Monday, April 11, 2016

What Just Happened to the Arctic Sea Ice?

The extent of the Arctic sea ice has skyrocketed in the last few days. Take a look at these plots from the National Snow and Ice Data Center (NSIDC).


 




It was thought we had passed the maximum sea ice extent. Instead, in the space of only four days, the extent has increased by 490,000 square kilometers, not only surpassing the level that had been tagged as the maximum, but passing the maximum from last year as well. And, it appears more increase is likely.

Is this data valid or the result of some anomaly? If valid, what does this surge mean? Is there more ice or is this merely the artifact of the 15% threshold. If the ice breaks up and spreads, there is more ice extent even with less total ice. Or, has there been some kind of temperature drop resulting in the growth of ice in certain regions?

This is what the temperature across the region looked like for April 10th (the dark areas are areas with no data).

Source: Polar Portal


This is what it looked like a week ago.

Source: Polar Portal
If anything, it looks to me as if the ice is warmer now than a week ago. I see nothing that would make me expect a surge to occur.

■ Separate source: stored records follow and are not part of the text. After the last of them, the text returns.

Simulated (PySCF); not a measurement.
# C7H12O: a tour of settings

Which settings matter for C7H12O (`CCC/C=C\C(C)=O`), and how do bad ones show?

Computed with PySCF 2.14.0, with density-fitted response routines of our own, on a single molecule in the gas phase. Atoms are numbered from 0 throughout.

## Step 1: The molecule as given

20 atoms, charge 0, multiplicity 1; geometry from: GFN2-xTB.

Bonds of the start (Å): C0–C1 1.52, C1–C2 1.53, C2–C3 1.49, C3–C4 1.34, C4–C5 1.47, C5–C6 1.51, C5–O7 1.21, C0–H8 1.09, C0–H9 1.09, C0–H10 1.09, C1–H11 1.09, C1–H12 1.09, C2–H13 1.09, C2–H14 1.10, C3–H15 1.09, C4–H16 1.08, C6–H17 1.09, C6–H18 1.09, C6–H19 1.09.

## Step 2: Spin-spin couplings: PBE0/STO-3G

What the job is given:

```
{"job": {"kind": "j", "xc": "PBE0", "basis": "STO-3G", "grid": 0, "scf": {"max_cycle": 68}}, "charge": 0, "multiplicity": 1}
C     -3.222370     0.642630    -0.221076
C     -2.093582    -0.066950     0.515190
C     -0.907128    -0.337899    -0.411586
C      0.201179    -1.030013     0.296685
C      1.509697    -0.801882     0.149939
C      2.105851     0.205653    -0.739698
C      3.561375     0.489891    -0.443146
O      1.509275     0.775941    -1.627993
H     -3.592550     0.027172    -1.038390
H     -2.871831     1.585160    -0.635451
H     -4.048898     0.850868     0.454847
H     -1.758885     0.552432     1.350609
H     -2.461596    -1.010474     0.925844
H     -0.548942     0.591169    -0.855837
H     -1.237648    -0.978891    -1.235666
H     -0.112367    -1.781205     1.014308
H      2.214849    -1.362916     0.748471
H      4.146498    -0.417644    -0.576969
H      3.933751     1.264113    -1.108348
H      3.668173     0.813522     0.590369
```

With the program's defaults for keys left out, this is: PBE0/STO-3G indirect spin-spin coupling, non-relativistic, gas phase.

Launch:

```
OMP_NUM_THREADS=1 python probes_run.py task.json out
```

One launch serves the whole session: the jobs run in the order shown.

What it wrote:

It will be interesting to see what NSIDC says.

UPDATE:

NSIDC has stated "The daily sea ice extent images are sporadically displaying erroneous data. NSIDC is investigating with our satellite data providers." What it looks like to me is one axis has been reversed somehow. If we change the change in the y-directions (up and down on the graph) and leave the x-components the same, we would get a plot that is entirely consistent with the trendline of the previous data. We'll see how this plays out.